Salvador Dali, “Profile of Time” Photo by Wikimedia Commons user “Julo”.
As you may have noticed, humans don’t perceive time passing at a constant rate. “Time flies when you’re having fun,” we say, or “the meeting was only an hour but it felt like an eternity.”
This phenomenon has obvious relevance to transportation and urban design. It’s well established, for example, that a walk seems to take less time if it’s more pleasant. Countless studies have established this as a matter of human psychology, and you probably also know this from your own experience.
But when the behavior science literature talks about improving perceived time, we should pause before deciding that this is the kind of time that matters.
As a transportation planner who sometimes works with architects, I often have this conversation:
Me: “If you design it that way, these people will have a 15 minute walk.”
Architect: “But it’s a beautiful walk, so it won’t feel like 15 minutes.”
The architect’s implication is that perceived time is what’s real. If a walk is so pleasant that it feels like five minutes, then you won’t notice that it’s actually 15.
Well, maybe you won’t, but the people waiting for you will. If you have to punch a timeclock at work, try telling your boss: “I’m not really late, because my perception of time is that I got here ten minutes ago.” For that matter, try telling that to the friends waiting to meet you, or to your spouse or child at home.

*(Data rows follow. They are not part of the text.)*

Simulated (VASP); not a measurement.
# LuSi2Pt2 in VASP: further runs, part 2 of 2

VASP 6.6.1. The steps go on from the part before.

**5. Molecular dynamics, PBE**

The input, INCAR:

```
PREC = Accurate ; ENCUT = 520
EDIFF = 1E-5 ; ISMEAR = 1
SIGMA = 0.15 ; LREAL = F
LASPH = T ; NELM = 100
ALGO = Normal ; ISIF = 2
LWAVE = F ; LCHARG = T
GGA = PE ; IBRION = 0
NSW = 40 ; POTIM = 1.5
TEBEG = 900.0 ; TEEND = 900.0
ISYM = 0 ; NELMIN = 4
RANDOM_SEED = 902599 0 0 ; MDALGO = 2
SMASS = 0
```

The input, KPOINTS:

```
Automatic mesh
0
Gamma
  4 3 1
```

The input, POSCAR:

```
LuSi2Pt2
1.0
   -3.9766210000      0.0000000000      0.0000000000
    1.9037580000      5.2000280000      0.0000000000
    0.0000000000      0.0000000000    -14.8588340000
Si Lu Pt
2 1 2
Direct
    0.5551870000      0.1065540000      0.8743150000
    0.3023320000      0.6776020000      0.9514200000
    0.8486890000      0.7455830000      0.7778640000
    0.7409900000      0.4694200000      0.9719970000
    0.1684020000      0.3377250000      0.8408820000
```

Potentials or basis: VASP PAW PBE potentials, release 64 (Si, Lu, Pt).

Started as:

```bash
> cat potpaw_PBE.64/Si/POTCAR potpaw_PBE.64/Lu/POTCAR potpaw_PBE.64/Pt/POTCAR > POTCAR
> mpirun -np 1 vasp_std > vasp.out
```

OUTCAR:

Perceived time is a crucial dimension of the human experience, and an important source of joy. Perhaps you have had the pleasure of just wandering, in a city or wilderness, without goal, deadline, or destination. [1] You just walk, drink in the sensations of the place, and when you come to a place where you could go one way or another, you go whichever way feels right, without regard to where you will end up. But important as these experiences are, they always end in ways that throw you back into objective time. The sun sets, or a business you need is about to close, or you have to meet someone.
Perceived time can be a great experience, and there’s nothing wrong with it, but it could also be called selfish time. Objective time, by contrast, could also be called social time. Social creatures cannot all live by their own clock. It is only by respecting objective time that humans can show up for each other in all the ways that make jobs, friendships, and families possible.
There is an obvious class dimension to this issue. If you make a trip longer in order to make it more pleasant, you’re imposing delay on people who can least afford it. When we decide to sacrifice low-income people’s objective time to improve their perceived time, we are measurably reducing their access to the things they need, thus measurably impoverishing their lives. To avoid these impacts, a logical and just approach to design and infrastructure would first focus on making the best use of people’s objective time, and only then, in cases where objective time is not at stake, work to improve perceived time.
So behavior science thinking is always at serious risk of elite projection. When someone says that a journey can be longer as long as it feels faster, I always ask, “for whom will it feel faster, and is that the only person who matters?”
[1] The French call this activity flânerie, and the person doing it a flâneur, a word that has come over into English in literary and urbanist contexts.